American Jewry, Philip Roth

redelephant: Just noticed a rather interesting review in Azure of Philip Roth’s 2005 novel, The Plot Against America. Samuel G.Freeman, a lecturer at Columbia University’s Graduate School of Journalism examines Roth’s fictional alternate universe, where Charles A. Lindbergh defeats FDR in the 1940 presidential election and begins a nation-wide campaign of anti-semiticism. Freedman writes:
Some critics attribute the book’s impact to a concern among Americans, and especially Jews, about the emergence of jihadist terrorism around the world. Others contend that the book serves as a deft and devastating parable of the America led by George W. Bush, who in their view is simultaneously an intolerant boob and a cunning, nascent dictator.While these two arguments have merit, I nonetheless think both miss the essential point. Whether by intent or accident, Roth’s novel speaks to a fundamental part of the American Jewish psyche: Insecurity.

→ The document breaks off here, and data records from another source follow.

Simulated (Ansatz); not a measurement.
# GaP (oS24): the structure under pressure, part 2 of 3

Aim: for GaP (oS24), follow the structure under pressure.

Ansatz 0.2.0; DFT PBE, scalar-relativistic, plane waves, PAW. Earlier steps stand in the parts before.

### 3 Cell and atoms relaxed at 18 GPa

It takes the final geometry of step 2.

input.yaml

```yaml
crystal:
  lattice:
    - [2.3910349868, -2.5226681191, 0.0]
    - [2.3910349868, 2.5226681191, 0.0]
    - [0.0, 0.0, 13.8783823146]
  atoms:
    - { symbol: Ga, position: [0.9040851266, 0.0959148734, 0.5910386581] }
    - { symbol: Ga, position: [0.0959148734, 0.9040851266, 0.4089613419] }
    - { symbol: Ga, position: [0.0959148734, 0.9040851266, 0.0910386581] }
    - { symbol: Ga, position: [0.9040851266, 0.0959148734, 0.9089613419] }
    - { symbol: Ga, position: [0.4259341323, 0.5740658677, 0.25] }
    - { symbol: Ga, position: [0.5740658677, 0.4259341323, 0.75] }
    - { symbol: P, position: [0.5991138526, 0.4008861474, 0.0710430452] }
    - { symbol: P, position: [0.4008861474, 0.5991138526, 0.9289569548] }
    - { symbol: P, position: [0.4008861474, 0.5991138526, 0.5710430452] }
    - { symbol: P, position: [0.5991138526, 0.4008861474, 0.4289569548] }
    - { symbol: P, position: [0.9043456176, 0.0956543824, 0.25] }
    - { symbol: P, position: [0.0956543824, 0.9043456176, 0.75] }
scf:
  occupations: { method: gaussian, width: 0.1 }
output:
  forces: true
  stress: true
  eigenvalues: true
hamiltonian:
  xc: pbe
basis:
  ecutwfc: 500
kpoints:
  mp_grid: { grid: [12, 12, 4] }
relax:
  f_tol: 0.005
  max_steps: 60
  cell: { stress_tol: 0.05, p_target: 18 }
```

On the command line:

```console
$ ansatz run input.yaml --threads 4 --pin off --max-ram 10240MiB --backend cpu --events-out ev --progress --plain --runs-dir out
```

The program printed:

What Roth has actually accomplished--and it is an immense literary achievement, indeed--is to make palpable for American readers the paralysis, anxiety, helplessness, betrayal, and fleeting, ill-fated resistance of European Jewry, particularly German Jewry, during the 1930s and 1940s. By setting all the events in a familiar American context, while holding fast to eternal truths of human nature and Jewish character, Roth has given us, all these decades later and a continent away, an acute answer to the terrible lingering questions of the Holocaust. Why didn’t more Jews flee? Why didn’t more Jews fight? Why didn’t they see the doom descending until it was too late?